Tips and Strategies for longitudinal Customer Closeness and Continuous Discovery Research communities

 
 

One thing we’re certain of at Indeemo is that, given the accelerating rate of change, it is increasingly critical for brands to create a culture of Continuous Discovery and implement longitudinal research programs that get them closer to their customers / users.

Having a panel of research participants available over a sustained period of time allows you to quickly assign tasks / ask questions as they arise and be more agile in your research. 

This is one of the reasons why a number of our clients are referring to Digital Ethnography as an alternative to Market Research Online Communities (MROCs). If you missed our previous blog on how our clients use Digital Ethnography as an alternative to Market Research Online Communities, it is worth a quick read. 

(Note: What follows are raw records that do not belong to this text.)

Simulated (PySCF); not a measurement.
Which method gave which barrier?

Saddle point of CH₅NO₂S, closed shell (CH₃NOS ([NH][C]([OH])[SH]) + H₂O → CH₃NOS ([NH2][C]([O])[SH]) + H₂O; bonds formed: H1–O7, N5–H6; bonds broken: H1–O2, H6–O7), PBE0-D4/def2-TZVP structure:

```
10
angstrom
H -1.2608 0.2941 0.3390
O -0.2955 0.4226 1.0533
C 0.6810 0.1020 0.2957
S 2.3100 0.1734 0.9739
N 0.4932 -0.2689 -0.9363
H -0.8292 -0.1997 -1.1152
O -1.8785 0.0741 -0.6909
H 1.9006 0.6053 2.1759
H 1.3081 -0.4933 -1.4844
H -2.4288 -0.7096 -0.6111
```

Regardless of what you call it, our clients are increasingly recruiting participants into a “research community” on Indeemo so they can conduct ongoing, agile research over a period of months and build a deeper understanding of their target audience. 

This post shares some advice on how you can leverage Digital Ethnography for long term, continuous research programs (or “communities”) that achieve the following goals: 

  • Transform your research with context rich, in-the-moment multimedia insights

  • Build customer closeness into the heart of your research investment

  • Build a deeper connection with your target audience

  • Be agile and iterative with your research

  • Build a framework for continuous discovery and learning with your customer at the heart of it. 

If you are curious about migrating away from research communities and using Digital Ethnography for longitudinal, continuous discovery and customer closeness, here are some tips that we hope will be useful.

 
 

 

How do I recruit respondents for Digital Ethnography online research Research community?

Great research starts with great recruitment. The benefit of using longitudinal Digital Ethnography as an alternative to MROCs means the ROI on your recruitment spend is multiplied significantly. The cost to recruit for a 1 week study or a 3 month “community” will typically be the same. This gives you much more bang for your buck, especially when research budgets are under pressure. 

Typically recruitment for using Digital Ethnography as an alternative to MROCs can be done in a number of ways.

 

Use a Qualitative Recruitment / Fieldwork Agency

This is how most of our customers recruit research respondents for Indeemo projects. Typically you provide your Qual Recruiter with a screener specifying your target customer personas / consumer segments and the recruiter will either tap into their own panel or go and source research participants for you.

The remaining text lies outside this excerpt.